Oman’s Robust RO 4.7 Billion Trade Surplus: What It Means for Investors and Business Growth
MUSCAT: Oman’s trade balance posted a surplus of RO 4.69 billion by the end of October 2025, down from a surplus of RO 7.307 billion in the same period of 2024. This decline reflects weaker export performance combined with rising imports, according to preliminary data from the National Centre for Statistics and Information.
The total value of merchandise exports decreased by 8 percent to RO 19.359 billion by October 2025, compared to RO 21.048 billion a year earlier. Conversely, merchandise imports increased by 6.8 percent, reaching RO 14.669 billion, up from RO 13.741 billion during the same period in 2024.
The reduction in export value was mainly due to a sharp 16.3 percent drop in oil and gas exports, which fell to RO 12.135 billion from RO 14.497 billion. However, non-oil merchandise exports grew by 9.9 percent to RO 5.612 billion, up from RO 5.106 billion, while re-exports increased by 11.6 percent to RO 1.612 billion, compared with RO 1.445 billion previously.

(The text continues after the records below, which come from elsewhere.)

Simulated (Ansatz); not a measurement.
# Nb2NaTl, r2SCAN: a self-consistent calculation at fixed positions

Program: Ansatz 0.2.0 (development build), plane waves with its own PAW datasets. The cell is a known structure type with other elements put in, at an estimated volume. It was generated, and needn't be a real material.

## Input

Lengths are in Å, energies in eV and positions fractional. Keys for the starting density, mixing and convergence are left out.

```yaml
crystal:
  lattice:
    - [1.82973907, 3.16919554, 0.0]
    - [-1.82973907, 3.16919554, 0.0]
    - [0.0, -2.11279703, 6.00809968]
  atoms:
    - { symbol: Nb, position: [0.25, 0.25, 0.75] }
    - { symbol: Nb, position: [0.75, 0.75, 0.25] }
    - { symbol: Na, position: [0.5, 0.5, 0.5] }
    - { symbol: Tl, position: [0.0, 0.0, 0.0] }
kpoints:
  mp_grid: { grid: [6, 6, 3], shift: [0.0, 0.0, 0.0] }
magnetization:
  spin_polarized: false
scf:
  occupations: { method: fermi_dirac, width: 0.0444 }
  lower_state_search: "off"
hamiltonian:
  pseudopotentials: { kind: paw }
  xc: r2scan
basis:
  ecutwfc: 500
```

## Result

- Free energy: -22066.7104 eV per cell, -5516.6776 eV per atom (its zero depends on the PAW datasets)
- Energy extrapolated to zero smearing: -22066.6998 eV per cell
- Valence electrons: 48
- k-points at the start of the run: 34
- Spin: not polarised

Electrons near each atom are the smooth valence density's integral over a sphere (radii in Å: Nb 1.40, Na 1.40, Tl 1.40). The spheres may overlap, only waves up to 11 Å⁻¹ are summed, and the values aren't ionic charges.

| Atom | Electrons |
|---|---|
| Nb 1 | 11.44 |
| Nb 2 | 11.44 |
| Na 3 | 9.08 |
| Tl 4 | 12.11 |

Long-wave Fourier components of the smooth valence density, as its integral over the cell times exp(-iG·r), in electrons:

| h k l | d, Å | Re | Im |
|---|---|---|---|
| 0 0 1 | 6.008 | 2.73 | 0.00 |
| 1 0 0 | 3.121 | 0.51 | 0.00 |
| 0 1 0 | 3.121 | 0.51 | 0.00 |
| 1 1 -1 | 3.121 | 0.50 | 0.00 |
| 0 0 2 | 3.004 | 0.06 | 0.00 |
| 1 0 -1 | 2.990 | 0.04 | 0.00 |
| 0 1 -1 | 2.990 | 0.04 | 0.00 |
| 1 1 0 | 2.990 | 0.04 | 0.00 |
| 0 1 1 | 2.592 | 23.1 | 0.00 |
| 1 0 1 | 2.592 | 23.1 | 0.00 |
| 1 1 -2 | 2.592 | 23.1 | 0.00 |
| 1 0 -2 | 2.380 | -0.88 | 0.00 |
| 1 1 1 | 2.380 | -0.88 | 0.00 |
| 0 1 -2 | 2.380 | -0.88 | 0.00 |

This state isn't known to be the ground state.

The UAE remained the leading destination for non-oil exports with RO 1.070 billion, marking a 27.6 percent year-on-year increase, and also led re-exports at RO 532 million. Re-exports to Oman from other countries totaled RO 3.491 billion.
Saudi Arabia was the second-largest recipient of non-oil exports at RO 920 million, followed by India at RO 597 million. In re-exports, Iran ranked second with RO 324 million, followed by the UK at RO 179 million. On the import side, China was the second-largest source at RO 1.556 billion, followed by Kuwait at RO 1.257 billion. — ONA
Special Analysis by Omanet | Navigate Oman’s Market
Oman’s shrinking trade surplus, driven by a significant decline in oil and gas exports, underscores the urgent need for economic diversification as non-oil exports and re-exports show promising growth. For businesses and investors, this signals a strategic opportunity to capitalize on expanding non-oil sectors and regional trade ties, particularly with the UAE and Saudi Arabia. Smart entrepreneurs should consider focusing on innovation and market expansion in non-oil industries to mitigate risks linked to volatile hydrocarbon markets.